Thursday, October 26, 2023

Marlene L. Daut's "Awakening the Ashes"

Marlene L. Daut is professor of French and African American studies at Yale University.

She applied the “Page 99 Test” to her new book, Awakening the Ashes: An Intellectual History of the Haitian Revolution, and reported the following:
Page 99 of Awakening the Ashes falls at the beginning of the fourth chapter of the book (there are nine total) called “Revolution.” This is a core chapter since I detail the world historical events of the Haitian Revolution (1791-1803), which in inaugurating the Age of Abolition took the world from slavery to freedom.

This page contains grim reaction to the February 1791 executions of two early revolutionaries who argued for equal rights for free men of color, Vincent Ogé and Jean-Baptiste Chavannes. Their torture by the French colonists—who tied them to a wheel, broke every bone in their bodies, chopped off their heads, and then put them on pikes to serve as a “warning”— has long been considered one of the major catalysts for the ensuing slave rebellion that erupted in August 1791. Another free man of color, Pierre Labuissonnière, reacted to the deaths by averring that this “punishment” was “without example,” also insisting that “the most ferocious cannibals have never done anything of the sort.” The colonists’ torture of these men became emblematic in Haitian thought of the cruelty of the French toward not just the free men of color, but the entire African population of the island, the majority of whom the French were enslaving. Yet although some of the enslaved were deeply affected by the executions, in the end, it was their everyday suffering that compelled them to engage in revolution and in so doing risk their own lives for freedom.
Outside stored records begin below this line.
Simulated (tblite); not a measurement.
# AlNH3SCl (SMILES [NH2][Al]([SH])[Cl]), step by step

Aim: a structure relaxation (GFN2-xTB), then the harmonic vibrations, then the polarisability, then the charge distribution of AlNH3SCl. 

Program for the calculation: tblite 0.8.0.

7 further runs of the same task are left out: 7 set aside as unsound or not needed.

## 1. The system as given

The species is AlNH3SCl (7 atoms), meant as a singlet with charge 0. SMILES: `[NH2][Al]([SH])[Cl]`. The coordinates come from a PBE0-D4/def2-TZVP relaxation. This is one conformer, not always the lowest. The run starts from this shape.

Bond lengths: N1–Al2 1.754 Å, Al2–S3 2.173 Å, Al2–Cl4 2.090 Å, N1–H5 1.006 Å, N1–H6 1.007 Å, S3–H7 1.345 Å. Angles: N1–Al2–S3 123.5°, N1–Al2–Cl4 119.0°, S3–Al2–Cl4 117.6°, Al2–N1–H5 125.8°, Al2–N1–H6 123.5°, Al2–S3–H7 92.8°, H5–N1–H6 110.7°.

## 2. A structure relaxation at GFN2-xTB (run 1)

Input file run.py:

But page 99 also takes seriously Labuissonnière’s claim that the manner of the executions was without precedent. I draw on an impactful line from Jean-Paul Sartre’s Morts sans sépulture (The Unburied Dead), a mid-twentieth-century play that takes place in Nazi-occupied France: “Is there any reason to go on living when there exist men who will beat you until the bones in your body break?” I use this scene to talk about how human beings torturing other human beings is an “existential problem of the highest order” that unites these two different moments in time. On this same page we glimpse the early nineteenth-century Haitian thinker Charles Hérard-Dumesle referring to the genocidal tactics the French army used to try to end the revolution as a “holocaust of blood.” A reader who stopped at page 99 though would not experience how the Haitian revolutionaries eventually triumphed against the French to become the first nation to permanently abolish slavery. However, this page does force confrontation with one of the central paradoxes of every revolution: counter-violence as the path to liberation. Sitting prominently on the page is a quote from independent Haiti’s founder and first head of state, Jean-Jacques Dessalines, who issued this firm warning to France: “Tremble, tyrants….our daggers are sharpened, your tortures are ready.”